A career en pointe: student success source of teacher’s pride

By REBECCA MUGRIDGE

To be a dance teacher is to instil the love of movement, grace and technique in your students that has been weaved into the fabric of your own life. You are gifting the steps of an artform to another person.

When Dance Centre Peregian Springs co-director Deborah Preece-Brocksom talks about her student Alfie Shacklock, the warm tones of pride and a deep, joyful respect are plain, like each word is softened with a smile.

For the last 11 years she has taught children on the Sunshine Coast how to dance, passing on the enchantment of classical ballet. Ask any dancer and they can tell you how a ballet teacher has a steely gaze that misses nothing in the classroom. Like a bird obsessing over teaching her young how to eat, hunt and survive, a teacher in ballet class focuses on each movement, tilt of the head and turned out leg. In ballet, posture is everything.

Deborah is currently celebrating a momentous occasion as a teacher: one of her students, a boy she has taught since he was just four, has just been offered a place at one of the premiere ballet centres in the world, the Royal Ballet Upper School in London.

According to the Royal Ballet School to be a successful dancer takes “talent, energy, commitment, focus and above all passion.”
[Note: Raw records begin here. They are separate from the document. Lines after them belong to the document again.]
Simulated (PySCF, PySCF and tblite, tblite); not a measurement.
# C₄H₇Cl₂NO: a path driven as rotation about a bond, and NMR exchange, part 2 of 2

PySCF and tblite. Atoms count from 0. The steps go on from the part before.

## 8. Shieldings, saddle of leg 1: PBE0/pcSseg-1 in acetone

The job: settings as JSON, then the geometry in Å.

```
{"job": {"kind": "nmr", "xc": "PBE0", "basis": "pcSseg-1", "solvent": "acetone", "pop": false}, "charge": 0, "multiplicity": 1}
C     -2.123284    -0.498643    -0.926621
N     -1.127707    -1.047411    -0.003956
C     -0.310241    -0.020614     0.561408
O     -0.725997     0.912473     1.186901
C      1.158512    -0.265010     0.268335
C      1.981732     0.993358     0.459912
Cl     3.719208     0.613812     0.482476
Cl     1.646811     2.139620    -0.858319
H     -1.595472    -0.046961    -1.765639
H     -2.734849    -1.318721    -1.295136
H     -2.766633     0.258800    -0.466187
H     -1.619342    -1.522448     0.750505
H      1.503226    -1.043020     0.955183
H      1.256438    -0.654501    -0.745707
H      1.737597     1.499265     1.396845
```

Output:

Alfie Shacklock’s career is off to a flying start. Image: supplied

Deborah says passion flows through her student Alfie’s veins like he is on fire with purpose, and it is this passion along with a grit and determination that was evident early on.

“He wasn’t one of those [born] incredibly talented children where you go, ‘wow, this could work’ … for Alfie it was actually a different story,” she said. “The sheer commitment he had; he just does not stop. I have never seen someone work so hard. He was such a stiff child and he had really what we call flat feet, absolutely flat feet but he developed them over years and years of work into really beautiful feet.

“When he was probably 10, we realised [this potential] and by the time he was 11 or 12 we absolutely knew, and I thought ‘oh my gosh this is going to end in something absolutely spectacular’.”

[Image 2: Alfie leaping into the air. Image supplied.]

Deborah helped shape Alfie into a dancer that ballet schools all over the world want to work with.

“The Australian Ballet school wanted him, the Queensland Ballet, Huston, Hamburg, Switzerland, La Scala and the Dutch National. Almost every big school wanted him, but he held out for the Royal Ballet and had to wait to be a certain age to audition for them.”

Alfie is not the only student succeeding at Deborah’s school. Evie Wilson also received a personal offer to attend a short-term visit at the Royal Ballet School, and four other dancers were all recently awarded scholarships for a five-week summer school in Moscow.

“A lot of our kids have gone on to the Australian Ballet School, to Hamburg, to the New Zealand Ballet and one of our students has already done some work with the Australian Ballet and the Queensland Ballet and has now gone to Europe with her first full-time contract. We are at that point now where our graduates are getting jobs.”

Deborah is a choreographer with over 50 full-length ballets behind her, an ex-first soloist with a 20-year career as a professional ballet dancer in over 10 ballet companies, an ex-ballet director for the State Theatre Ballet in Coburg, Germany and the State Theatre Halbersadt and has a BA (Hons) First Class Degree in Dance. Deborah opened The Dance Centre Peregian Springs with her husband and co-director Richard Leader in June 2009 to pass on her passion to the next generations.

“My husband and I were both ballet dancers ourselves and then we were ballet directors and then I did university training to become a teacher,” she said.

The dance school’s Instagram page has a quote in a post that says, “Some people dream of success while others wake up and work hard for it.”

This is evidently true for both the students and their dedicated teacher.